Delay
A very important design consideration in implementing voice communications networks is
minimizing one-way, end-to-end delay. Voice traffic is real-time traffic and if there is too long
a delay in voice packet delivery, speech will be unrecognizable. An acceptable delay is less
than 200 milliseconds. Delay is inherent in voice networking and is caused by a number of
different factors.
There are basically two kinds of delay inherent in today's telephony networks:
Propagation delay – caused by the characteristics of the speed of light traveling via a
fiber-optic-based or copper-based medium of the underlying network.

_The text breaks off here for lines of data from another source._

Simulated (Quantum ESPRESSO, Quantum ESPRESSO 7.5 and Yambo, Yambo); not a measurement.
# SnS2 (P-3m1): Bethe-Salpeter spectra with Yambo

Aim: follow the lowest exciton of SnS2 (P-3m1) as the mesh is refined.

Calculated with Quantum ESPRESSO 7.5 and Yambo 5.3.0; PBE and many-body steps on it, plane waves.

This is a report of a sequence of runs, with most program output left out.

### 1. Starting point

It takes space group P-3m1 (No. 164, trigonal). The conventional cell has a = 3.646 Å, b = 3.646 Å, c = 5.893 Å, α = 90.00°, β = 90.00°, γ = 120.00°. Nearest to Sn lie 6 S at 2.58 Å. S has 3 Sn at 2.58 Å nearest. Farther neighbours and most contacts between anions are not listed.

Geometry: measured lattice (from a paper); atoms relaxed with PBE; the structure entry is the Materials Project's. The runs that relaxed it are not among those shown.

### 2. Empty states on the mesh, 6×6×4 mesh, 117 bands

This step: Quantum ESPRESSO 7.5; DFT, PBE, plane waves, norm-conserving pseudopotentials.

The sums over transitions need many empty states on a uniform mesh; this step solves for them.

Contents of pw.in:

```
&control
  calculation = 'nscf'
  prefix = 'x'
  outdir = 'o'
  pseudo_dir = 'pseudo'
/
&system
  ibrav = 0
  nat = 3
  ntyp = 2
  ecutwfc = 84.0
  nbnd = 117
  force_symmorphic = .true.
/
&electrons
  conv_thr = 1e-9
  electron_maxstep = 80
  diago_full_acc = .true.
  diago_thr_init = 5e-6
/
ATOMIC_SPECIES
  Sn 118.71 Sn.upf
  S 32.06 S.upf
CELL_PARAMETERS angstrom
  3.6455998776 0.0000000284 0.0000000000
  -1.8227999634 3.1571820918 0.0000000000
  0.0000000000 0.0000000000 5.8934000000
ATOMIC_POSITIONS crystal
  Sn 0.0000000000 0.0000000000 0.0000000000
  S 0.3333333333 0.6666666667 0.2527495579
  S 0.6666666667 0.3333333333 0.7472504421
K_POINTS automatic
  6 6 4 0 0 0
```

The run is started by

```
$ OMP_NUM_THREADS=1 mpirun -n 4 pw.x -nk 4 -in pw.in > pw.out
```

! Handling delay (also called serialization delay) – caused by the devices that handle voice
information and have a significant impact on voice quality in a packet network. This
delay includes the time it takes to generate a voice packet. DSPs may take 5ms to 20ms
to generate a frame and usually one or more frames are placed in a voice packet.
Another component of this delay is the time taken to move the packet to the output
queue. Some devices expedite this process by determining packet destination and getting
the packet to the output queue quickly. The actual delay at the output queue, in terms of
time spent in the queue before being serviced, is yet another component of this handling
delay and is normally around 10ms. A CODEC-induced delay is considered a handling
delay.
The table below shows the delay introduced by different CODECs.
CODEC Bit Rate (Kbps) Compression Delay (ms)
G.711 PCM 64 5
G.729 CS-ACELP 8 15
G.729a CS-ACELP 8 15
Serialization delay
Serialization delay is the amount of time a router takes to place a packet on a wire for
transmission. Fragmentation helps to eliminate serialization delay, but fragmentation, such as
FRF.12, doesn't help without a queuing mechanism in place. For example, if a 1000-byte
packet enters a router's queue and is fragmented into ten 100-byte packets, without a
queuing mechanism in place, a router will still send all 1000-bytes before it starts to send
another packet. Conversely, if there is a queuing mechanism in place, but no fragmentation,
voice traffic can still fail. If a router receives a 1000-byte packet in its queue and begins
sending this packet in an instant before it receives a voice packet, the voice packet will have
to wait until all 1000 bytes are sent across the wire, before entering the queue, because once
a router starts sending a packet, it will continue to do so until the full packet is processed.
Therefore, it is essential that there is a method for a router to break large data packets into
smaller ones, and a queuing strategy in place to help voice packets jump to the front of a
queue ahead of data packets for transmission.
End-to-End delay
End-to-end delay depends on the end-to-end signal paths/data paths, the CODEC, and the
payload size of the packets.
Jitter
Jitter is variation in the delay of arrivals of voice packets at the receiver. This causes a
discontinuity of the voice stream. It is usually compensated for by using a play-out buffer for
playing out the voice smoothly. Play-out control can be exercised both in adaptive or nonadaptive
Echo Cancellation
Echo is hearing your own voice in the telephone receiver while you are talking. When timed
properly, echo is reassuring to the speaker. If the echo exceeds approximately 25ms, it can
be distracting and cause breaks in the conversation. In a traditional telephony network, echo
is normally caused by a mismatch in impedance from the four-wire network switch
conversion to the two-wire local loop and is controlled by echo cancellers.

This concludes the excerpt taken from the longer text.